More Muon Magnetism
Posted by on Friday, August 18, 2023 Under: Particle Physics
Over the last few days, the scientific media has been reporting on a new result in quantum mechanics and particle physics, and promoting it as a major discovery or as the first signs of a fifth force of nature. The actual experimental result is the announcement of a more precise measurement of the magnetic moment of the muon, and further confirmation that it does not agree with the standard predictions of theoretical physics, but unfortunately it may not be as revolutionary as some articles are currently claiming.
(I had previously written an article on the initial experimental results in this topic in April 2021, but since the underlying theory is unchanged, the majority of this article will be an extended clip from that article.)
Most people know about electrons. They are tiny particles that orbit the nuclei of atoms and are responsible for all chemical reactions. The movement of electrons in conductors and semiconductors are responsible for electricity, electronics, and all modern technology. They are one of the most prevalent particles in our Universe.
What most people do not realize is that there exists an exact duplicate of the electron which shares all of the same properties, but which is approximately two hundred times heavier. This particle is called the muon, and it is the subject of today's announcement.
There is something odd about the magnetic moment of the muon.
Every particle has a property called the magnetic moment, which determines the strength of its interaction with a magnetic field. For particles such as the muon, it can be expressed as a multiple of a fundamental magnetic moment, denoted by g, and it was originally believed that the muon had g=2. (which is why this experiment was called the Muon g-2 experiment).

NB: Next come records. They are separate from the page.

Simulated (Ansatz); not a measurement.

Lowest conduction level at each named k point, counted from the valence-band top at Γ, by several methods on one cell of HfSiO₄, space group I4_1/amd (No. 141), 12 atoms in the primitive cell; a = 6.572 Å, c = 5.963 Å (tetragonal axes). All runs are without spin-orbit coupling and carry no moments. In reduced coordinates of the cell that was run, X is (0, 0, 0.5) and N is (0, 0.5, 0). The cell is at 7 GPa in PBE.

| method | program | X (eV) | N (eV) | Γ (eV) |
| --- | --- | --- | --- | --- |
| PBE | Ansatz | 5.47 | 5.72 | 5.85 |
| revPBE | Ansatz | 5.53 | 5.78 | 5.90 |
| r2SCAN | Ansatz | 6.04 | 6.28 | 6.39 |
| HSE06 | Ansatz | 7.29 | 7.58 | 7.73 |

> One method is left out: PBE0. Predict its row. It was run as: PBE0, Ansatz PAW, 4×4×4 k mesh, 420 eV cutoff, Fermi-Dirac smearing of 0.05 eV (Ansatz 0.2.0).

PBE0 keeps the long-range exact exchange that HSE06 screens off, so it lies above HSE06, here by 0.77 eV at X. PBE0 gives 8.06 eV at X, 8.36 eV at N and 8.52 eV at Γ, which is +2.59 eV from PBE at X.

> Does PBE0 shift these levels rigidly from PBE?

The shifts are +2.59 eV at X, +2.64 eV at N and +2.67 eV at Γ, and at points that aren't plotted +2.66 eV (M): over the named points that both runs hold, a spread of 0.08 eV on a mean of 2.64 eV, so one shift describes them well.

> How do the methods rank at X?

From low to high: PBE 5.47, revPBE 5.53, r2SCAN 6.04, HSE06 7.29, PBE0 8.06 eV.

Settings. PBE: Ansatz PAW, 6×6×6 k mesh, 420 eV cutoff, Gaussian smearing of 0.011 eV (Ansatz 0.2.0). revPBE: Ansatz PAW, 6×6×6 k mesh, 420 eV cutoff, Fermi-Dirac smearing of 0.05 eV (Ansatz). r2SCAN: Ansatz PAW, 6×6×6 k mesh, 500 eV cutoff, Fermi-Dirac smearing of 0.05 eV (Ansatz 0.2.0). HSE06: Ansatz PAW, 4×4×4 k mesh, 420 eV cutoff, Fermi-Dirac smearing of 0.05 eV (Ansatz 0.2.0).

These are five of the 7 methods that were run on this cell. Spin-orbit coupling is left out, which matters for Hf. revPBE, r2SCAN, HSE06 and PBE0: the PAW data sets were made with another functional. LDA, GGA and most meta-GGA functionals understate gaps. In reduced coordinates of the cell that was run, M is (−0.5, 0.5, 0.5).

However further development of quantum field theory changed this prediction slightly. It predicts that all particles are surrounded by a cloud of virtual particles that pop into existence for a brief moment, and then disappear again. All particles that exist in nature will also exist in this cloud, with some lasting for shorter periods of time than others. As these virtual particles will also interact with electric and magnetic fields, they will slightly alter the magnetic moment of the particle. And since the cloud includes exotic particles that have yet to be discovered, precise measurements of this magnetic moment could give us new insights into the laws of physics beyond the Standard Model.
And that is what this team from Fermilab is claiming to have detected.
Back in 2001 a precision measurement of the muon g value showed a variation from the best predictions of the Standard Model. This was an intriguing result, and was widely reported as being the possible first signs of a new force or particle in nature, but lack of time and funding before the experiment was shut down meant that the preliminary result could be explored no further.
In the last twenty years though there have been three very important advances in this research. The first was that a group of theoretical physicists focused their efforts on refining the calculation of the g value, and have now produced a much more accurate and precise result. The discrepancy seen twenty years ago cannot be explained away as an error in the theoretical predictions.
The second advance was that Fermilab has built a more intense beam of muons, as well as more sensitive and precise detection methods, and used this to improve the experimental measurements of the muonic magnetic moment. They have been taking measurements for several years using the new muon beam and improved measurement techniques, and today revealed the results of their analysis.
The theoretical prediction and the experimental measurement of the muon's magnetic moment do not match. The difference is not significant enough to definitively declare that there is something new and unknown, but only one in forty thousand experiments would be expected to see such a large discrepancy. (This of course assumes no human error, which is also always a possibility in such large scale experiments)
The leading theory at this point is that the cloud of virtual particles surrounding the muon contains one or more new particles that are not currently known to scientists. There are many such proposals for new particles from the theoretical physics community, but as yet no strong evidence to support any of these theories over the others. However if such particles do exist, then they would be expected to be found in the virtual cloud that surrounds the muon, and when a photon from a magnetic field interacts with these exotic particles it would appear that the muon itself has a slightly odd interaction with the magnetic field. That would explain the observed discrepancy.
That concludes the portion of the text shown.